US President Donald Trump's year-long fight to exert greater control over the Federal Reserve will arrive at an unlikely destination: the Supreme Court.
Justices on the US high court on Wednesday are scheduled to hear arguments over Mr Trump's effort to fire Lisa Cook, one of the seven members on the Federal Reserve's Board of Governors.
In an unprecedented move last year, Mr Trump tried to sack Ms Cook, claiming she had engaged in mortgage fraud. Ms Cook has not been charged with any crime and denies the allegations.
If the Supreme Court sides with Mr Trump, it could give the President more influence over the Fed and, consequently, setting its benchmark interest rates.
Defining moment
The Federal Reserve Act of 1935 states a Fed official can only be fired “for cause”. The phrase has never been defined because no president before Mr Trump has attempted to fire a Fed official, although it is generally believed to mean malfeasance or neglect of duty, rather than a disagreement over policy.
David Wilcox, who previously led the Fed's research and statistics division, said that while the allegations against Ms Cook are “thin at best”, it is still unclear how the Supreme Court will define that phrase.
“If they grant that degree of discretion to the president, then the concept of independence is really a historical relic,” said Mr Wilcox, now a senior fellow at the Peterson Institute for International Economics and director of US economic research at Bloomberg Economics.
“We can kiss that goodbye, because at that point, the President would be empowered effectively to fire anybody with whom he had a disagreement, policy-related or otherwise.”

In legal documents, Ms Cook argues that Mr Trump's argument “would eviscerate the Federal Reserve’s independence”.
Pressure campaign
The Fed's refusal to bow to pressure from the White House to aggressively lower rates has infuriated the President.

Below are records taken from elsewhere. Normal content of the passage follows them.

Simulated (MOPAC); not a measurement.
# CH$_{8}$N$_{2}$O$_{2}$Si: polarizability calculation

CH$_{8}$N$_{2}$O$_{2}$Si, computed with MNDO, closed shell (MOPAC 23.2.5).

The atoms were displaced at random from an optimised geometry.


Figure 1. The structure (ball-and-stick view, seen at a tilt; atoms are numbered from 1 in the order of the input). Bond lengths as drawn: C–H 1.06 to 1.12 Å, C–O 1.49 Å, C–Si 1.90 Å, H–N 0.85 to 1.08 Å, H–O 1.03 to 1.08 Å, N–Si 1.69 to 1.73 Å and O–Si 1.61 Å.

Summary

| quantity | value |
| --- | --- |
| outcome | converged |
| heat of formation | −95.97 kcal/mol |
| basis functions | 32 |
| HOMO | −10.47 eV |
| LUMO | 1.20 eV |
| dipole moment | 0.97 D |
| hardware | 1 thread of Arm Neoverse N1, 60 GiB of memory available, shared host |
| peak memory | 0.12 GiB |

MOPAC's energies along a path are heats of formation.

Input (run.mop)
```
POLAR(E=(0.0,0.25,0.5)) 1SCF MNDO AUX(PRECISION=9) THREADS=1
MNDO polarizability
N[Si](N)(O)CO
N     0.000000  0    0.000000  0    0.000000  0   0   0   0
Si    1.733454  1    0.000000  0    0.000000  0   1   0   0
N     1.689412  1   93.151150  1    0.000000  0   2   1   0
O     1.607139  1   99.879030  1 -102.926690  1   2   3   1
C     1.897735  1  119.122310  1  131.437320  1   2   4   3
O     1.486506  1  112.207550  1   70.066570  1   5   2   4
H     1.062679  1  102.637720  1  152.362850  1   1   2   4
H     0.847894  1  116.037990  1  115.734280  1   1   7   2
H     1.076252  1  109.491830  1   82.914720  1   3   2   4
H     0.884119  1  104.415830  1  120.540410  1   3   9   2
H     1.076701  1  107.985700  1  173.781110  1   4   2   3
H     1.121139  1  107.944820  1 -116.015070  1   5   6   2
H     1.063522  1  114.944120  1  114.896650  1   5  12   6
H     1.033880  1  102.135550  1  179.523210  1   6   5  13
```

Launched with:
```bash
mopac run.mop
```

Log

Fed Chair Jerome Powell has pointed to the uncertainty over tariffs as a key reason for being on hold for much of 2025 before he steered the committee to cut rates in its final three meetings last year. Public remarks from influential Fed members indicate they are now on hold for the next few months.

“Over the past year, we've had a stringent test. It's like an engineering stress test of their design. And thus far, that design has survived remarkably well,” said Mr Wilcox.
But the stakes were raised even higher last week, when Mr Powell revealed he was under criminal investigation by the Justice Department over renovation costs at the central bank's headquarters. The mild-mannered Fed chief offered a forceful defence of the Fed’s independence and accused the inquiry as a pretext to pressure the central bank into cutting rates.
“The threat of criminal charges is a consequence of the Federal Reserve setting interest rates based on our best assessment of what will serve the public, rather than following the preferences of the President,” Mr Powell said.
Mr Trump said he was unaware of the Justice Department's action against the Fed chairman.
Fresh obstacles
Still, the criminal inquiry complicates the process for Mr Trump to place a new leader on the Fed board, with Mr Powell's chairmanship scheduled to expire in May. Fed watchers believe it will be an uphill battle for Mr Powell's successor to distance themselves from the White House.
“Whoever it is that Trump picks, it will be viewed as a non-independent-pick,” said Derek Horstmeyer, a professor at George Mason University.
Fed officials serve staggered, 14-year terms that are meant to limit the number of appointments a president can make during their term to blunt political influence, although Fed officials rarely see out the duration of their tenure.
Analysts also believe that if the criminal inquiry was meant to intimidate Mr Powell to leave the board at end of his chairmanship, it could have had the opposite effect. Mr Powell can still serve out his remaining two years as Fed governor.
“That said, while an open investigation may increase the prospect of him staying, the more likely scenario remains that he steps down after his 14 years of service, in our view,” Wells Fargo economists wrote.
Markets anticipate that whoever takes Mr Powell's place will steer the Fed down a more dovish route. Traders believe the Fed will next cut rates in June, when the next Fed chair is presumably in place, according to CME Group data.
But economists also warn of case studies like Turkey, which has dealt with double-digit inflation and weak economic growth for a decade, as a consequence for bending to political pressure.
Mr Horstmeyer said that while Mr Trump may have the lower short-term rates he desires, it could also lead to higher inflation and higher long-term rates that affect borrowing costs like mortgages
“You get all of those in conjunction. So, Trump may not even want this. Lower short-term rates could just mean inflation again,” Mr Horstmeyer said.